Enough NLP to be dangerous

Imaginary Problem

Suppose we want to predict the next word of a sentence.

“Oh, I really love ________”
“The Netherlands is _______”
“The final episode of Game of Thrones was ______”

How can we model the problem?

Let’s discuss three of them:

Statistical models and N-Grams
Naive one-hot encoding
Learn embeddings, like word2vec

N-Grams

An n-gram is a subsequence of n items from a given sequence.

input = ‘My dog is beautiful and funny’

Bigram = ‘my,’ ‘my dog,’ ‘dog is,’ ‘is beautiful,’ ‘beautiful and,’ ‘and funny’
Trigrams = ‘my,’ ‘my dog,’ ‘my dog is,’ ‘dog is beautiful,’ ‘is beautiful and,’ ‘beautiful and funny’

N-Grams are Markov Chain models

Suppose we want to predict which word x should follow word y?

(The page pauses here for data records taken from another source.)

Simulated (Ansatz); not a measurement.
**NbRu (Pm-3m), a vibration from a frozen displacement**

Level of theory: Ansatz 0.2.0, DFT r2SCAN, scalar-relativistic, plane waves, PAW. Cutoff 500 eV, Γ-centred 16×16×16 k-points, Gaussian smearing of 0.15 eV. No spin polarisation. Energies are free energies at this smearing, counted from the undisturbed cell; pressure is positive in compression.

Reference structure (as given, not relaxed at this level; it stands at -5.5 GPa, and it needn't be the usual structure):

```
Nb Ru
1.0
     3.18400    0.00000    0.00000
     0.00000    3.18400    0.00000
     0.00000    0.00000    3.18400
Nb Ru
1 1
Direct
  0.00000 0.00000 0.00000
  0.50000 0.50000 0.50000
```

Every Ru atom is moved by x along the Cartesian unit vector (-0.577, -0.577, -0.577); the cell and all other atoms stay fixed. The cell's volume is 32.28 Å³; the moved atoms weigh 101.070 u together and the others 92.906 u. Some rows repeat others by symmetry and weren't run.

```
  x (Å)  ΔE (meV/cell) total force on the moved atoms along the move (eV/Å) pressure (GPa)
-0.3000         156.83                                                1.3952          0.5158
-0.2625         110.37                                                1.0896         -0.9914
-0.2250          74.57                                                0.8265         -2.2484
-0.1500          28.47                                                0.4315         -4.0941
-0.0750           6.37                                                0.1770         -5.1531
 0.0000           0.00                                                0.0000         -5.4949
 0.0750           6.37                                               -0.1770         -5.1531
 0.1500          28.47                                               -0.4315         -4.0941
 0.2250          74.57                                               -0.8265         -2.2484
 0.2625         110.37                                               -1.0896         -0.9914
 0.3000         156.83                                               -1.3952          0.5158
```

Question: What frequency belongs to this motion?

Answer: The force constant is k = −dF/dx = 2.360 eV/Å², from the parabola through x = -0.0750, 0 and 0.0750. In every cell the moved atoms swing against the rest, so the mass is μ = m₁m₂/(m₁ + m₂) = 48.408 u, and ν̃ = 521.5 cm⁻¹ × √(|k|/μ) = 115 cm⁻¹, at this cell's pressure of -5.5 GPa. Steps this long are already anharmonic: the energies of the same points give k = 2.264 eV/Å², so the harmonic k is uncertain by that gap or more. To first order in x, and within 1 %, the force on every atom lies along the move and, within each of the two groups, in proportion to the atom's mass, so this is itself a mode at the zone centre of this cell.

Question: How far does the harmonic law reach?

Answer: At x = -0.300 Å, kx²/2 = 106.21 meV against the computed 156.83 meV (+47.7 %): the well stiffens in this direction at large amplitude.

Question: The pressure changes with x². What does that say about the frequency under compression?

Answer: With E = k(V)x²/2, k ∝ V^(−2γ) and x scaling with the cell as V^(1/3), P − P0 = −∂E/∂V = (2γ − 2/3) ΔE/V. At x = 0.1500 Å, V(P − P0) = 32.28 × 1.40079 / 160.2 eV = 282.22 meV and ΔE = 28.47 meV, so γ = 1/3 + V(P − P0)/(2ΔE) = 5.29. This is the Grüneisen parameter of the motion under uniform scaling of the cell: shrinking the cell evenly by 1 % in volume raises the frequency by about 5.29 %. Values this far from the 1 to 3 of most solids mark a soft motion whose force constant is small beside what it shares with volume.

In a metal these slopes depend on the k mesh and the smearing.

Condition the likelihood of x occuring in the context of bigrams.
P(dog | my) = C(my dog) / C (my)
Basically, P(wn | wn-1), or more broadly P(wn | w1, w2, …, wn-1).
Similar to a Markov models, as they also assume that one can predict the future without looking too far!
Read Introduction to N-gram models, by James Pustejovsky, 2015 edition of the Computational Linguistics course at Brandeis University.

One-hot encoding

“Suits without Mike and Harvey? Give me a break!”
- Suits = [1, 0, 0, 0, 0, 0, 0, 0, 0], without = = [0, 1, 0, 0, 0, 0, 0, 0, 0], Mike = = [0, 0, 1, 0, 0, 0, 0, 0, 0], …, break = [0, 0, 0, 0, 0, 0, 0, 0, 1]
- (But for all the words in all the sentences in our dataset)
Use the hot-encoded words to train the model.

The problem?

Lack of context!
Transformation is not made via supervision
Words are represented by ‘random vectors,’ which have no real meaning.
Similar words are not necessary closed to each other.

Embeddings

We transform the words to vectors in a supervised manner.
Words with similar meaning would be grouped together.
(Do the “animal example” on the board)
Canonical example: king - man + woman = queen
Unintuitively: it learns not only about words that co-occur, but also about words that did not co-occur.

Example

Vector Representation of words. Source: https://www.tensorflow.org/tutorials/representation/word2vec

Word2Vec and Fastex

There are many techniques to learn vector representations from words:
- Word2Vec (via CBOW and skip-grams)
- Fastex
- …
Interesting posts on Word2vec: 1, 2, 3, 4
How to use pre-trained word embeddings in PyTorch

Seq2Seq

Really popular in translation tasks, e.g., from one language to the other.
RNNs (we learned about them before)
Input -> [Encode -> {Context] -> Decode} -> Output
See the nice examples by Jay Alammar
Attention mechanisms: Attention allows the model to focus on the relevant parts of the input sequence as needed.
Nice refs for seq2seq models: 1, 2

For you, in practice

A traditional flow when applying NLP in SE:

Given some source code, you:

Transform it into a bag of ‘words.’ Often, the AST tokens.
- To discuss: how to visit the AST?
You pass it through an embedding layer (just use pytorch’s one).
The outputs of the embedding layer are then inputs to the rest of your architecture.
In future lectures: code2vec

Discussion

When transforming the AST into a ‘list of words,’ can you see a challenge (that does not happen so intensively in natural language)?

English has ~171k words.
How many words does ‘code’ have?